Self-care is essential. Your mental health is going to be tested to the max, so get outside and walk if you can. Make sure you eat healthily, because your brain will need to be fed maximum nutrition - you'll need that to help you sleep and come up with lots of creative solutions. If you can find friends to talk to in confidence, that will help too.

Stand up for yourself and don't be a martyr. Not necessarily easy if you're the outsider, but otherwise you go under.

AnneLovesGilbert · 18/03/2021 21:47

A partner/spouse who has and maintains reasonable boundaries. I think that if you don’t have that, with the best will in the world life will be extremely difficult as a step parent.

Don’t care about things relating to the child(ren) more than your partner does. There’s balance to be had between “my house, I get an equal say” and “are table manners/unmade beds/meticulous homework etc the hill i want to die on”.

Don’t tolerate being second best - whatever that means. Don’t tolerate anything from a partner who’s a parent because they’re a parent that you wouldn’t from a partner wasn’t. Them having kids isn’t doing you a favour and if they want to be with you they owe it to you to invest in the two of you as a unit.

KylieKoKo · 18/03/2021 22:12

Honestly, I think pick a partner who doesn't expect you to parent his children with a reasonable ex and nice children. I think those are the reasons I'm happy.

ihavenowords30 · 18/03/2021 23:20

Definitely a partner that puts me and our relationship as a priority and makes sure we have our time also.

Doesn't expect me to go above and beyond ( which is probably why I do because I don't resent it)

bogoffmda · 18/03/2021 23:24

By taking a deep breath - not rising to the obvious goady teenage behaviour.

Not sweating the small stuff and agreeing house rules at the start and sticking to them.

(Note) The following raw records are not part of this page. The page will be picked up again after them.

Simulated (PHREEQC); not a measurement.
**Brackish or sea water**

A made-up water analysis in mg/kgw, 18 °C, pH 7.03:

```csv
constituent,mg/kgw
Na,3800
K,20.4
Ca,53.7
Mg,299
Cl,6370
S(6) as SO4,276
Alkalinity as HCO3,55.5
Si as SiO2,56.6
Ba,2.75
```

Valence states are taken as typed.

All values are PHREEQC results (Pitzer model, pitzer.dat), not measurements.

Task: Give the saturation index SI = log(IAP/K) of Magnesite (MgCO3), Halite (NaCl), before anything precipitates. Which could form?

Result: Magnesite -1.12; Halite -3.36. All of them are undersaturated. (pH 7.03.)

And on the odd occasion showing you hurt too - I sat on the floor and cried, my mum had died 2 days before, DSCs descended and were just being horrible about lack of food they liked, the mess etc - they were hungry what was for tea - Dad was going to be late traffic etc etc. I said my Mum died am a bit behind and the middle one said - yes well that is not my problem you need to get over it and get me food.
All the kids were shocked - silence reigned, mine hugged me and the others pciked up the mess and made supper forall of us Nothing was said but it was a turning point and the aggro levels dropped massively

user1493413286 · 19/03/2021 06:39

I consider myself a happy step parent; one of the big parts of that is that DSD is lovely, fun and enjoyable to spend time with (mostly anyway as she is a normal frustrating child too). What helps is communicating with DH especially when she does things that annoy me, he’s not blind to her faults and will pick her up on things (stuff around the house and taking care with belongings can be a source of tension). If something hasn’t worked then we work out how to do it differently next time.
I’ve also found it much better now that i have very little contact with her mum, I used to be involved in pick ups so saw her a lot but through practicalities I no longer am and that’s given me a lot of peace.
I think that physical distance has also given me a bit more emotional distance from the things her mum does too and I’ve accepted that I can’t change what her mum does and it is very sad how it impacts DSD but I can’t change that either. The only part I can change is how it impacts me and the DC that DH and I now have together. It’s small things like if we have something planned and DSD doesn’t come then we still do it or if weekends are messed around and her mum wants her to come when we’ve got something going on that would make it hard then we don’t cancel our plans.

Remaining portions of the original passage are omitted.